ETF investment concept, Exchange Traded Fund, ETF stock options and stock market index fund, Growing Wealth in the Financial Market. — Photo

Exchange-traded funds (ETFs) have the potential to be an excellent choice both for amateur investors eager to diversify a portfolio but without the experience or time to deal with the regular management of a large number of positions as well as seasoned investors trading actively to capitalize on advanced leveraged strategies. It's no wonder that these easy-to-use investment vehicles have ballooned in popularity in recent years.

Before investing in an ETF, though, it's essential to understand the way that these funds are structured and the costs associated with them. In many cases, the fees associated with investing in an ETF—known as the expense ratio—have been driven lower by fierce competition from multiple providers offering similar products. At the same time, some funds may be quite expensive and use highly advanced strategies best suited to specialist investors.

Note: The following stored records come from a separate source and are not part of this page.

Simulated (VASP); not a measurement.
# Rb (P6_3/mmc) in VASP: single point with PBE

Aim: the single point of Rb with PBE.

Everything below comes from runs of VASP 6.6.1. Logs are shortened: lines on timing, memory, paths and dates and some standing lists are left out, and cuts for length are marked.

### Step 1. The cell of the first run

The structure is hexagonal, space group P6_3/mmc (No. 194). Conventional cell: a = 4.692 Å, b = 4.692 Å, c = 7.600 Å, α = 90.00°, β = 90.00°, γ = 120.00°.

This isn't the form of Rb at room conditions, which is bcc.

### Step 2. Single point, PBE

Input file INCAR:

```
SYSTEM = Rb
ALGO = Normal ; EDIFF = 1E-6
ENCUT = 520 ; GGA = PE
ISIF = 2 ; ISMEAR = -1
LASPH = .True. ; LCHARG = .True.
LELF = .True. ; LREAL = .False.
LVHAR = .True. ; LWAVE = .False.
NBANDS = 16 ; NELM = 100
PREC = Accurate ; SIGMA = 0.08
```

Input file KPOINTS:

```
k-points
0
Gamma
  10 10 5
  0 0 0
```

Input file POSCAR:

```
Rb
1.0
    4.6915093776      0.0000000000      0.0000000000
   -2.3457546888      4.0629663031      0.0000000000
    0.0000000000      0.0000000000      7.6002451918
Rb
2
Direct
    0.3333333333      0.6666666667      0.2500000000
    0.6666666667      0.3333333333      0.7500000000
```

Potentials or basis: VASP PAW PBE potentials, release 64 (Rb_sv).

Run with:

Given thousands of different ETFs are available for investment, each investor will need to gauge their own goals and interests before comparing similar funds and making a selection. Niche funds may appeal to particular investment goals but may also offer low assets under management (AUM) or trading volume levels, which can cause liquidity and cost concerns. Fortunately, many ETFs are generally a good bet for investors of all experience levels.

VanEck Semiconductor ETF: Capitalize on the Chip Craze

Semiconductor stocks have had a tremendous run in recent months, with two leaders—NVIDIA Corp. (NASDAQ: NVDA) and Taiwan Semiconductor Manufacturing Co. Ltd. (NYSE: TSM)—now among the ten largest companies in the world by market capitalization. Still, as NVIDIA has demonstrated with its recent share price decline, investing in individual chipmakers carries risks despite the extreme popularity of many of these firms.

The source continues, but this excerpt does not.